Trend No. 4: Mis-channeled funds: The government is funding jobs, not the job creators. Stimulus money spent on job-generating contracts will not bring the enduring returns that business growth will produce. Money channeled into startups will provide exactly the kind of economic stimulus sought by government. Success in the startup community has a rapid multiplying effect. With the accompanying effects of innovation, countless new jobs could be created.
Trend No. 5: Problem: Currently no effective systems exist for government to channel money to the startup community. The SBA is ineffective and even dysfunctional when working with startups. Without access to seed funding, the only startups likely to gain traction are low-cost and zero-cost enterprises. These mostly homebased operations will factor into the recovery, but will be skewed heavily in the direction of online businesses. Steady lasting growth will have to come from better funded micro companies.
Trend No. 6: Reason for optimism: The online digital world is an engine that requires little startup capital. Profitability for new business is often within reach of even those with little or no money. Little wonder more and more talent is shifting away from physical products toward the online marketplace.
Trend No. 7: One-person businesses are springing to life with surprising regularity. The “Empire of One” business model, which seems to be under the radar of colleges and business schools, is catching fire because of innovations that have leveled the playing field, allowing individuals to even compete with much larger companies.
Trend No. 8: The Business Colony Solution: enterprise zones and incubators for individuals. Call them hatcheries, business suites or anything else as long as support mechanisms are put in place to improve success rates of one-person and small businesses. New entrepreneurs may chafe and even balk at the stack of paperwork. Navigating a maze of bureaucratic red tape should be made easier. Enticement should be used to ignite business formation around industries expected to have unusual growth. Cities will take the lead in experimenting and supporting Business Colonies. Regardless of government involvement, colonies are bound to form around specific industry themes such as photonics, nanotechnology, online gaming, genealogy, and many more less exotic businesses. For this natural process to accelerate, though, it will take startup money.
China’s incentive
The importance of stimulating entrepreneurship has not been lost on Asian nations. Communist Youth League of China will set up a fund to help young people establish their own businesses, as part of efforts to ease employment pressures, particularly among graduates, China.com reported in February.
According to figures from the Chinese Academy of Social Sciences, 1.5 million college graduates may have failed to secure jobs by the end of last year. A further 5.92 million new graduates will enter the job market in 2009.

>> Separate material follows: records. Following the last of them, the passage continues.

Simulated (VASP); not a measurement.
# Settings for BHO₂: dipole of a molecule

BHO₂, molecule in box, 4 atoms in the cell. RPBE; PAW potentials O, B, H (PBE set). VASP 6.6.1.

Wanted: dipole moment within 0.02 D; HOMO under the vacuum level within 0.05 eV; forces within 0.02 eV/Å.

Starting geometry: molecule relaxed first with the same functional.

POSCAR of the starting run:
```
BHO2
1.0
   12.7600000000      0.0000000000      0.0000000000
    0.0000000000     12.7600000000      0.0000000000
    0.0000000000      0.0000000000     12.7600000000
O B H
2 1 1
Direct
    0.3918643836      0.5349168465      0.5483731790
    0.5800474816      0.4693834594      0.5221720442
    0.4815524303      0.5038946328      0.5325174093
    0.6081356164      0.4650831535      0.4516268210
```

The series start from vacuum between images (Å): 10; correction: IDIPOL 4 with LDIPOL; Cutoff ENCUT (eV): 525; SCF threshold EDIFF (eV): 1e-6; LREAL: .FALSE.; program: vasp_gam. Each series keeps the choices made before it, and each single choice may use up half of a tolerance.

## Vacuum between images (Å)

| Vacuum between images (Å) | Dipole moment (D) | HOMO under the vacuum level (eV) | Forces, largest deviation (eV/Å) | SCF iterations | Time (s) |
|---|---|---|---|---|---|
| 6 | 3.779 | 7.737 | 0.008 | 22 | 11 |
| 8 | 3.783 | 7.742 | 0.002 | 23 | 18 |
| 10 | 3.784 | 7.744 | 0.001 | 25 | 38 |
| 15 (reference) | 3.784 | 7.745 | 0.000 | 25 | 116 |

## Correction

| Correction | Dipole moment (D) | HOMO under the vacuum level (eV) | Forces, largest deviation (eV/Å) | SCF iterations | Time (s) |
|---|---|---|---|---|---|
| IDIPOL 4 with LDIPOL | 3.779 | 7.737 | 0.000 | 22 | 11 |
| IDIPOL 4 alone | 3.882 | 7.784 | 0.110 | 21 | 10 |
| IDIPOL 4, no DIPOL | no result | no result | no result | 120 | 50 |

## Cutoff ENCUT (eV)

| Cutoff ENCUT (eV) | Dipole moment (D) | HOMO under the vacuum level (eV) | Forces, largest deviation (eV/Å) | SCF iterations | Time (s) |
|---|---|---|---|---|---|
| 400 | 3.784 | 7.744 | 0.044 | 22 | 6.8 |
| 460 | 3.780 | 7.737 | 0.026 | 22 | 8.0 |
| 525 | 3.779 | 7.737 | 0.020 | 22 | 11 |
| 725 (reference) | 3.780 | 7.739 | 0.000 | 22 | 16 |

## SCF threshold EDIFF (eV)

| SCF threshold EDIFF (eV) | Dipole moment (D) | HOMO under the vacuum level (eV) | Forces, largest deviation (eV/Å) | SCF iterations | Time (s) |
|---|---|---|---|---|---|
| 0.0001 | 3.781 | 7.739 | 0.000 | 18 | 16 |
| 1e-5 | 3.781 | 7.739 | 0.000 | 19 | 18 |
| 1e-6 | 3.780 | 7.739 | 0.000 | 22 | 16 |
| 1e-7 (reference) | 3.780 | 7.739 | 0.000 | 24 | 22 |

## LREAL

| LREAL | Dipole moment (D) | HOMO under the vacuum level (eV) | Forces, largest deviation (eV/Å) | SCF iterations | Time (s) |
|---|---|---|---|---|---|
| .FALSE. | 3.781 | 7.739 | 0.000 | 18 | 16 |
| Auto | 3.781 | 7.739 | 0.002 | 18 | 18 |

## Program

Local governments are also offering favorable policies to boost employment prospects. For example, Hangzhou offers college graduates guaranteed loans of 50,000 to 200,000 yuan ($75,000 to $300,000) to help them start up their own firms.
Another Asia story
The U.S. is the oft-cited leading nation for startups. Forbes notes that some $30 billion goes to 4,000 investments. Sounds impressive until a would-be entrepreneur strikes out seeking cash for start up in this tight-money economy.
Risk aversion seems a common and frustrating theme among nations that would like to emulate the U.S. Japan has been feeling the pressure of a decades-long recession but still has not found the magic formula to entice investment. It has found the business climate too resistant to invest in startups.
Empire of One business model
An Empire of One business is a one-person operation (though, sometimes a married couple) with far reaching spheres of influence. Typically the Empire business outsources most of its functions – information products marketed and sold online, coaching and consulting operations, and products manufactured in China or India, sent to a distribution center in the U.S., with customers in the U.K. and Brazil. Manufacturing, marketing, bookkeeping, accounting, legal needs, and operations are all outsourced to other businesses around the world.
In addition to product based businesses, other Empire models will include coaching and consulting businesses, freelancers, Internet-based businesses, solo practitioners and many more.
These are not novel concepts. The difference is mostly size. Street savvy may have once dictated asking often and asking for a lot of investment money. But this advice fit a different time. Investors and government should take another look at the one person operation that has been able to take advantage of many new tools. With the aid of software and the Internet, individuals are well equipped to serve off-shore markets and profit – with time for family, too. An acumen for leveraging talent, moving products across borders, as well as maintaining control of a vast and virtual empire will be the important measures of this group.
The Empire of One business model, too is attracting former corporate executives, who possess these skills, and wish to extricate themselves from dealing with employees.
Over 80 percent of all new startups will be created by what I am calling a lifestyle entrepreneur – people who’ve gone into business to take more control over their own lives and to build a lifestyle that suits them. Increasingly these are women, a trend the BBC notes will tip the scale of the wealthy, with female entrepreneurs representing 60 percent of the U.K.’s wealthiest by 2025.
Ironically, the driving force behind this aspect of entrepreneurship, will not be money. Health and happiness have replaced wealth as the new mantra of the mid-life professional. Fifty-seven percent of the work force now insists they will not take on extra stress associated with greater responsibility even if it means more money. But we can wager none will turn down a bigger income that comes with greater freedom and quality time.
Business Colonies
Business will become more fluid. Talent and projects will converge for short periods of time around temporary assignments. Imitating the movie industry, where a single movie project attracts diverse workers ranging from camera operators to actors and script writers, the Empire of One will attract various independent contractors for temporary assignment. Once a project is complete, team members disband and form around new projects.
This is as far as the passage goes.